Relating SMOKE power plants to EPA's eGRID power plants

I have two datasets- both of which supposedly document EGU’s (Energy generating units) over CONUS, which I am trying to ‘mesh’. By meshing, I mean draw a one-to-one connection between EGU’s in eGRID power plant database (2018 or 2019), and EGU’s as documented by SMOKE using ORIS identification codes.
Since SMOKE does not classify EGU’s using renewable energy sources as their primary fuel type since they are non-emitting EGU’s, I have filtered out all renewable EGU’s in the eGRID dataset, as well as those that are classified as anything but operational (‘OP’). However, the number of independent ORIS codes reported in various SMOKE files is significantly different than the number of individual ORIS codes reported in the eGRID dataset, as well as varying amongst themselves.
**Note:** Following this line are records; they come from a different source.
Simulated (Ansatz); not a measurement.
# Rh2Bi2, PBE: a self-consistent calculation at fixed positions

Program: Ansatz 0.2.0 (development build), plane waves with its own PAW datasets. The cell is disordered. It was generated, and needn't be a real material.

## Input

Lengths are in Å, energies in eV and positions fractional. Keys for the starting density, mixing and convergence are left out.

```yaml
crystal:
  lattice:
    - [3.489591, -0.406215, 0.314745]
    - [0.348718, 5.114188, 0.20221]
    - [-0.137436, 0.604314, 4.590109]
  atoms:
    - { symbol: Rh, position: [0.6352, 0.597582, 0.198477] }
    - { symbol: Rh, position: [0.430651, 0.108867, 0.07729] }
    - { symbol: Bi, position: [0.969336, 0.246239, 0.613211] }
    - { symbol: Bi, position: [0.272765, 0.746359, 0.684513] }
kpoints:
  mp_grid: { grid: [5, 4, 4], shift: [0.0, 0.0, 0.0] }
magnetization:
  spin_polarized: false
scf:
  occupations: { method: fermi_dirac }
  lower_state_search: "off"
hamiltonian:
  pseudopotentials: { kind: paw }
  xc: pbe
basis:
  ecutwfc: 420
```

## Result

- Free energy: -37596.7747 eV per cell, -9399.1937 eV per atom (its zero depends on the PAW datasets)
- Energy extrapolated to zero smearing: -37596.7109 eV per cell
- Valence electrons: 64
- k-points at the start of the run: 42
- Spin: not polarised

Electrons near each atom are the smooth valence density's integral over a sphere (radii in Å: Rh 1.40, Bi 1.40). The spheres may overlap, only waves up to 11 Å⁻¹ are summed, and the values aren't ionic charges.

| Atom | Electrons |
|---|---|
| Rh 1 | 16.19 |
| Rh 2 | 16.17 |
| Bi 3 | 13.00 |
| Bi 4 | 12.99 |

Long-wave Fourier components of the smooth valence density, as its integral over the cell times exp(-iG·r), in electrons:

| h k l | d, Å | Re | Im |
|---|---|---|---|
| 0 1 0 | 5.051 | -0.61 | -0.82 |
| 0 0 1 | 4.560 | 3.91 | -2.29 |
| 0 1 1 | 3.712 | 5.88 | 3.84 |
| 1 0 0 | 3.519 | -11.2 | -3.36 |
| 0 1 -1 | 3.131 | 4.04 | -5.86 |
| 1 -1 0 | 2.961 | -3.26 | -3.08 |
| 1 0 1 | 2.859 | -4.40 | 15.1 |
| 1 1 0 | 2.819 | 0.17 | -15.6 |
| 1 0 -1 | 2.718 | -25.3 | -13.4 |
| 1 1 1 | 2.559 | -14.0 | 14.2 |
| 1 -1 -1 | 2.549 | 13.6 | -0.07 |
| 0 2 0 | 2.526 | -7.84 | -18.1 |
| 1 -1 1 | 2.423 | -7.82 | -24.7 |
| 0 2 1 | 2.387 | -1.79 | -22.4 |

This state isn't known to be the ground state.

EPA eGRID_2018_file: 4000+ individual ORIS codes

ptegu_file: 3162 individual ORIS codes
cemsum file: ~1400 individual ORIS codes
orisdesc_04dec2006: 2229 individual ORIS codes

Does anyone know why these numbers aren’t equating, or where I can get a definite list of every EGU that SMOKE uses?
Why don’t the cemsum, ptegu, and orisdesc files (all SMOKE-related files) have at least roughly equal lengths/dimensionalities if they’re all being used by SMOKE?

Note: The term individual ORIS ID is used, because any/all redundant ORIS ID’s (because of power plants containing multiple active boilers, and thus the same ORIS ID per boiler/generator) have been reduced to one representative ORIS ID to represent power plants (with x amount of boilers), or individual lat/lon pairs, for all four aforementioned files.

1 Like

To solve this, ORIS IDs were matched through the FF10 file and PSRC file. ~1/2 of the Oris codes were in the ff10 file in a column other than the ‘oris_facility_id’, and the other ~1/2 happened to be in the PSRC file. However, cross analyzing the eGRID dataset and the newly matched ORISID - PTEGU file, there seems to be some additional, active boilers in the eGRID dataset that are not in the PTEGU file.

EGRID contains every unit that contributes power to the grid according to the EIA. This is a broader set of units than what goes into the EGU inventories we use for modeling because only the units with a NEEDS IDs and CAP emissions are selected for the EGU inventories. There are some units with known ORIS IDs that are not selected for the EGU sector because they are not in NEEDS and there are other units that are not matched to ORIS IDs but could be.

The cemsum file only contains those units with hourly monitor data reported to CAMD and available in the yearly hourly CEMS data, which is an even smaller subset of the units that contribute to the grid. The ORIS description file (orisdesc) is something that we don’t consistently update because it is rarely used.

EGRID has a page where they are publishing an ORIS->EIS ID crosswalk and the script that they use to create it:

https://www.epa.gov/airmarkets/power-sector-data-crosswalk

There are also issues related to 1-1 unit mappings between eGRID / ORIS and EIS. We have a cross work that includes NEEDS IDs here:

ftp://newftp.epa.gov/Air/emismod/2016/v1/reports/EGU/egu_2016_2023_2030_NEEDS_NEI_ERTAC_xref_13jun2019.xlsx

Often but not always ,the NEEDS ID is a concatenation of the ORIS facility and boiler IDs.

1 Like

It doesn’t sound like you have a further question – if you do please repeat it. The eGRID and ptegu won’t fully match – we base our matching off of the NEEDS database.